Google today patched Nexus devices in an over-the-air update against a critical vulnerability that could be exploited by an attacker on the same Wi-Fi network.
The patch addresses multiple vulnerabilities in the Broadcom Wi-Fi driver that could be abused to allow for remote code execution. The patches were pushed out in builds LMY49G or later to Nexus devices and shared on Jan. 4 with carrier and manufacturer partners. The fixes are expected to be released to the Android Open Source Project in the next two days.
Google said it is unaware of public attacks against any of the vulnerabilities patched in today’s Android Security Bulletin.

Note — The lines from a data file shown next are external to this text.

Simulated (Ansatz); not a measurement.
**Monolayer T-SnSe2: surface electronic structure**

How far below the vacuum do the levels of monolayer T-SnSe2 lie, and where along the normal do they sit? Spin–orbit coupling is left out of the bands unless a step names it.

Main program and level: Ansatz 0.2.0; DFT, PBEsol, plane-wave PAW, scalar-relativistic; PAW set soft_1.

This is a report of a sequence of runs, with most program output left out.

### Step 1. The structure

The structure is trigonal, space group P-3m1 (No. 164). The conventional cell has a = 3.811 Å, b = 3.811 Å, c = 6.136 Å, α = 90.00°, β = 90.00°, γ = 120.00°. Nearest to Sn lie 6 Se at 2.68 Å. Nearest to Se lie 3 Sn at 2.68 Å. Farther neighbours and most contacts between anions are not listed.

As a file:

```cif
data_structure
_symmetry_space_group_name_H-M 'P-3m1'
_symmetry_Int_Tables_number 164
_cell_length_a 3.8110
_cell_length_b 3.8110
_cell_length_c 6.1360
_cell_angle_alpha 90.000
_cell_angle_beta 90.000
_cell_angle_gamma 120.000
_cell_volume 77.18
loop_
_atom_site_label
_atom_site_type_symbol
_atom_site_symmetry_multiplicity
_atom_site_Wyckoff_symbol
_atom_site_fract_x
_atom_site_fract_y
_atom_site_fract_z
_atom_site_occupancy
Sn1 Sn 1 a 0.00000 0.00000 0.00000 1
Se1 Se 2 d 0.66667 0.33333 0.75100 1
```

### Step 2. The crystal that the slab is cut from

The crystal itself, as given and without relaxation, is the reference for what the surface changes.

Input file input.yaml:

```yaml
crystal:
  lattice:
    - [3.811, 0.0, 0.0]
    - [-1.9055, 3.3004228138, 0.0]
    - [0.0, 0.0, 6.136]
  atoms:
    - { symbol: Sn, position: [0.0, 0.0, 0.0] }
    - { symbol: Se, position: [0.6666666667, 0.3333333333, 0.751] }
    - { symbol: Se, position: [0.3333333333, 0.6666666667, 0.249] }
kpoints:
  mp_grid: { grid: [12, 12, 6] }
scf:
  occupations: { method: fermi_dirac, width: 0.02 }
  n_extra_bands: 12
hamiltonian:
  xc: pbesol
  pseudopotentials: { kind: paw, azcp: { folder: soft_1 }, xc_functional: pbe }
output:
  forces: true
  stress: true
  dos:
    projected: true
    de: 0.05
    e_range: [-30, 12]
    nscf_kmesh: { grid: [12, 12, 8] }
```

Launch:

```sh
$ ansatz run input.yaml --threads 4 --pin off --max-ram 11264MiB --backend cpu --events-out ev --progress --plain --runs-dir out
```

The Wi-Fi vulnerabilities can be exploited by sending a malicious wireless control message packet. The packets could corrupt kernel memory and expose an Android device to remote code execution at the kernel level.
“These vulnerabilities can be triggered when the attacker and the victim are associated with the same network,” Google said in its advisory. “This issue is rated as a Critical severity due to the possibility of remote code execution in the context of the kernel without requiring user interaction.”
The flaws, CVE-2016-0801 and CVE-2016-0802, were privately disclosed Oct. 25 by the Broadgate Team, Google said.
As has become customary with the monthly Android patch release, Google has again patched critical vulnerabilities in Mediaserver. Flaws in the software were at the crux of last summer’s Stagefright vulnerabilities and exploits and continues to be a soft spot.
Mediaserver can be attacked via multiple means, most effectively via remote content such as MMS files or browser playback of media files. The service can access audio streams as well, and is granted privileges that other apps do not have, Google said.
“During media file and data processing of a specially crafted file, vulnerabilities in mediaserver could allow an attacker to cause memory corruption and remote code execution as the mediaserver process,” Google said in its advisory.
The flaw, CVE-2016-0803 and CVE-2016-0804, were separately disclosed in October and November. A separate elevation of privilege flaw was also found and patched in Mediaserver and could be exploited to gain Signature or SignatureOrSystem privileges, Google said.
Today’s bulletin also patches two critical vulnerabilities in Qualcomm components, the Qualcomm Performance Module and the Qualcomm Wi-Fi Driver, both of which allow for elevation of privilege for an attacker and can be leveraged to launch further attacks.
The Qualcomm performance event manager component for ARM processors can be exploited using a local application to run code at the kernel level. Google said “permanent device compromise” is possible, requiring firmware to be re-flashed in order to patch the operating system.
The Qualcomm Wi-Fi driver, meanwhile, can be attacked using a local application to run code at the kernel level as well. Both bugs were disclosed in November.
The final critically rated vulnerability was patched in the Debuggerd component and opens the door to the phone being rooted. Debuggerd is a tool used to debug and analyze Android crashes. The flaw, CVE-2016-0807, was found internally, Google said.
Today’s bulletin also patches an elevation of privilege flaw in the Android Wi-Fi component, a denial-of-service flaw in the Minikin library, and an information disclosure vulnerability in libmediaplayerservice—all of which were rated High severity—and factory reset protection bypass vulnerabilities in the Setup Wizard.